Barclays, HSBC, and Citi, alongside several other prominent financial institutions in the United Kingdom, have joined forces to embark on an innovative collaboration aiming to revolutionize banking practices through the pilot of tokenized deposits.
This initiative, spearheaded by a consortium of British banks including Barclays and Citigroup, is geared towards optimizing the tracking of banking payments.
According to a recent press release from UK Finance on April 15th, the consortium is initiating the “UK Regulated Liability Network” experimentation phase.
This phase involves leveraging a “shared ledger” mechanism to streamline the complexities of cross-border transactions.
Lee Braine, the Chief Technology Officer at Barclays, expressed optimism about the potential of these experiments to enhance customer experiences and mitigate market fragmentation in retail payment ecosystems.
Gilbert Verdian, CEO of Quant, provided insights to Bloomberg, suggesting that participating firms are expected to engage with the trial platform for a duration of two to three years before contemplating commercial implementation.
Apart from banks and Quant, key payment systems such as Mastercard, NatWest, Nationwide, and others are actively engaged in this pioneering pilot program.

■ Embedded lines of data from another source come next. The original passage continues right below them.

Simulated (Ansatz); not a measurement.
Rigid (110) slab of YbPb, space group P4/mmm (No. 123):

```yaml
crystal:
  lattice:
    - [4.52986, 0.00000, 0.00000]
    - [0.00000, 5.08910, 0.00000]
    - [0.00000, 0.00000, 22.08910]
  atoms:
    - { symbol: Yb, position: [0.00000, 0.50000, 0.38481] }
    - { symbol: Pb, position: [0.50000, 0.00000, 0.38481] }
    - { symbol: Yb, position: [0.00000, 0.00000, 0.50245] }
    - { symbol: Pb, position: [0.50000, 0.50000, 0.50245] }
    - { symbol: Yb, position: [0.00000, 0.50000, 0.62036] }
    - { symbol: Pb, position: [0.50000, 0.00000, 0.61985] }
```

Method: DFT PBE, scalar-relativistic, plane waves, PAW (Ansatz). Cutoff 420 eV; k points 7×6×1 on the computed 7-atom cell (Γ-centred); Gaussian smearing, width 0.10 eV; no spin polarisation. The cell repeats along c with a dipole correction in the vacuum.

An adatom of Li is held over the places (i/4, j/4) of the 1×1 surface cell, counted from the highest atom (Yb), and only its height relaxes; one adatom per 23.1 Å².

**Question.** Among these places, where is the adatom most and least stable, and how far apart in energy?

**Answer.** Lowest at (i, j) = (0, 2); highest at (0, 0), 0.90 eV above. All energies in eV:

Scheduled to run until the summer of 2024, the experimentation phase will meticulously evaluate various aspects, including customer and business benefits, technical feasibility, and legal frameworks surrounding shared ledger settlement systems.
Although details regarding the specific blockchain network for the “shared ledger” remain undisclosed, there is a broader trend of entities exploring the integration of tokenization services with existing products.
Notably, in early April, GF Securities, an investment banking firm based in Hong Kong, made waves by launching a local tokenized commercial paper on the Ethereum blockchain.